Is the US Packers and Stockyard Act a panacea for Australia?

Is the US Packers and Stockyard Act a panacea for Australia?

Is the US Packers and Stockyard Act a panacea for Australia?

3 October 2014

The following opinion piece was first published in Beef Central on Friday, 3 October 2014.

The Senate Standing Committee on Rural and Regional Affairs and Transport recently delivered its report on ‘Industry structures and systems governing levies on grass-fed cattle’.

The Senate Committee made a total of seven recommendations, most of which were not endorsed by a variety of industry lobby groups. 
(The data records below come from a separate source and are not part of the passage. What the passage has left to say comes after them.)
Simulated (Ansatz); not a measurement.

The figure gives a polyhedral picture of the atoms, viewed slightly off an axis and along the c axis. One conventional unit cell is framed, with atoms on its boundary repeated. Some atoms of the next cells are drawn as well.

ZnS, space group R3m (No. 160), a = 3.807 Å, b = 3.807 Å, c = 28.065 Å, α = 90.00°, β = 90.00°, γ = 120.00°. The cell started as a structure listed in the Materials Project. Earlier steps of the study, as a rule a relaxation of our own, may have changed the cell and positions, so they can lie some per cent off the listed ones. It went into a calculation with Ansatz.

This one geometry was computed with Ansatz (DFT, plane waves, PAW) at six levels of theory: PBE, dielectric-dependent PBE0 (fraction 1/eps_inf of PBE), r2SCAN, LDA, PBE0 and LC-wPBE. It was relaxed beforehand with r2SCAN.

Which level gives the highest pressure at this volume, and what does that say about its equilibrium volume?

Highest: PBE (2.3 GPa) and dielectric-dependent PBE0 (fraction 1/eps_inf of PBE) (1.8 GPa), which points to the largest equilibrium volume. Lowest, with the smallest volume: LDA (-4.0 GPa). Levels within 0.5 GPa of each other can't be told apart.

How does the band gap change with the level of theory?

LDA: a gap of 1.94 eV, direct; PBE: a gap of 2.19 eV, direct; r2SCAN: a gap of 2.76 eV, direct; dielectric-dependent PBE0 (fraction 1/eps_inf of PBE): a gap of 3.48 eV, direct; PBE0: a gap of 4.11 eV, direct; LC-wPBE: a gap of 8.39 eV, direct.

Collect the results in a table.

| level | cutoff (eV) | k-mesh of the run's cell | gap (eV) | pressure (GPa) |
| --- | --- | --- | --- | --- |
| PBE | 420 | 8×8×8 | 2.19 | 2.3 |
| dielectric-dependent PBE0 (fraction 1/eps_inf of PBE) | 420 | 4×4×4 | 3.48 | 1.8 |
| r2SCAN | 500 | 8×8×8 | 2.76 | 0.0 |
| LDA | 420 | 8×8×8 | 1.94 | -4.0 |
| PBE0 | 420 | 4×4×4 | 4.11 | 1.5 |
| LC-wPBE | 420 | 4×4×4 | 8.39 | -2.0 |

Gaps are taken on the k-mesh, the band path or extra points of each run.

The final recommendation made by the Senate Committee seems to have garnered the least attention, namely that the Department of Agriculture, in consultation with the cattle industry is to conduct an analysis of the benefits, costs and consequences of introducing legislation akin to the United States legislation, the Packers and Stockyards Act 1921 (Packers Act) and Livestock Mandatory Price Reporting Act 1999 (LMPR Act).

In the words of the US Congress, the purpose of the Packers Act is ‘to assure fair competition and fair trade practices, to safeguard farmers and ranchers ... to protect consumers ... and to protect members of the livestock, meat, and poultry industries from unfair, deceptive, unjustly discriminatory and monopolistic practices.’

The Packers Act was introduced in 1921 after decades of openly anti-competitive behaviour by the ‘Big Five’ meat processors that controlled and manipulated the beef processing market.  The US Senate at the time concluded that with a ‘multitude of producers on the one hand, and a very limited number of packers and distributors on the other, the packing industry lent itself ready to monopoly.’

It was the high concentration ratios in the beef packing sector in the early part of the 20th century that prompted the introduction of the Packers Act.  However the level of concentration in the US at the moment is even higher now than when the Act became law in 1921.  In this regard, it is noted that in 1972 the largest four firms in the US slaughtered 25% of the cattle, whereas this figure is now well above 80%.

Further, 75% of cattle were purchased at US stockyards by processors in 1950.  However, by 2010, over 80% of cattle purchased by processors were sourced directly from feedlots.

The increase in concentration and the trend towards producers selling to processors through forward contracts caused the US Congress to pass the LMPR Act in 1999. Surveys that have been conducted following the introduction of the LMPR Act reveal that the system has suffered from a number of issues, which have included the significant problem of whether the data being reported by the processors was in fact accurate. 

One survey sought the perceptions of feedlotters to the introduction of mandatory price reporting.  In relation to whether mandatory price reporting was benefiting the beef industry, 22% of the respondents strongly disagreed with this statement and almost 50% of respondents believed that it was not benefiting the beef industry.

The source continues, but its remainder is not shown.